Drayton’s representation of Somerset in Song 3 of Poly-Olbion takes us back to a time when water was an accepted part of the regional environment. Schemes to drain the Somerset Levels did not begin in earnest until later in the seventeenth century. While we know that locals in Drayton’s time pursued more rudimentary ways of managing water, Poly-Olbion is notable for its appreciation of this watery landscape as not only richly fertile but also beautiful. The poem acknowledges no alternative to traditional ways of managing this land, for the simple reason that no alternatives had yet been proposed. Yet it makes very clear, and serves as an interesting historical reminder, that sodden land is not necessarily useless land.
Somerset, as William Hole’s map also demonstrates, is a land dominated by water. The village of Muchelney, a key site of flooding in 2014, was then ‘the Isle of Muchelney’. Similarly, Glastonbury, surrounded as it was by rivers and ‘Marshie grounds’, was known as ‘the Isle of Avalon’, the rivers surrounding it lending weight to a contemporary desire to locate Arthurian legend in the English countryside. Drayton was only too pleased to endorse this mythology. Now, while it is still possible to stay at the Isle of Avalon Caravan Park, inundating waters are seen as aberrant, and there is little reminder of what made the Arthurian identification plausible for the early modern mind.
Drayton’s emphasis on fertility is perhaps more arresting. In his poem, the manifold rivers of this landscape are not only beautiful in themselves; they underpin a richly productive rural economy. The River Bry is thus beset by ‘many a plump-thigh’d moore, & ful-flanck’t marsh’. Wiltshire, by contrast, is represented as wasted, its land overly devoted to hunting and other gentlemanly exercises. But Somerset ‘her selfe to profit doth apply, / As given all to gaine, and thriving huswifrie’:
This liketh moorie plots, delights in sedgie Bowres,
The grassy garlands loves, and oft attyr’d with flowres
Of ranke and mellow gleabe; a sward as soft as wooll,
With her complexion strong, a belly plumpe and full.

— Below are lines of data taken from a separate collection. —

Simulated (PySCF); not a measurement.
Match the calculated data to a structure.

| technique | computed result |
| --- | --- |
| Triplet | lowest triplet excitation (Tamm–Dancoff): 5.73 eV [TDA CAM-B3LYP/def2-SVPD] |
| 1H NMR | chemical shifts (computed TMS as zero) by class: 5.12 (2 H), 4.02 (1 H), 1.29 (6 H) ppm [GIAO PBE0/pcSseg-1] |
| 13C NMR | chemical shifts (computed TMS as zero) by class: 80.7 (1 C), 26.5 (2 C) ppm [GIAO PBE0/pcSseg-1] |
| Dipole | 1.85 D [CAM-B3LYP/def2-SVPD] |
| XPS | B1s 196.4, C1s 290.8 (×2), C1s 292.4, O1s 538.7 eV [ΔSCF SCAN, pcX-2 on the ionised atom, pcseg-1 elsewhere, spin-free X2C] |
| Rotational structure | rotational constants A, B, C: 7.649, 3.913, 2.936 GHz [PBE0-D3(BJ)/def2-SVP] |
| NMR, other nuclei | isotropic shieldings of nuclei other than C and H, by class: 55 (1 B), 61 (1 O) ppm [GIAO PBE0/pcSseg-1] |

There are many criticisms, from a practical point of view, that one might make of Drayton’s depiction of the Levels. In particular, these passages lack the rich detail of regional farming practices that he devotes to the fens in East Anglia (see esp. Song 25), nor do they acknowledge calamitous floods such as those of 1607, an event so disturbing that it attracted attention as far afield as the Netherlands. There is perhaps, as many Somerset residents might complain today, more than a touch of metropolitan fantasy to the whole thing. Yet Song 3 remains striking nonetheless as a representation of a landscape which has not yet learned, as Drayton sees things, that water needs to be tamed, and that marshes need to be drained. And he presents it as a place both of abundance and beauty.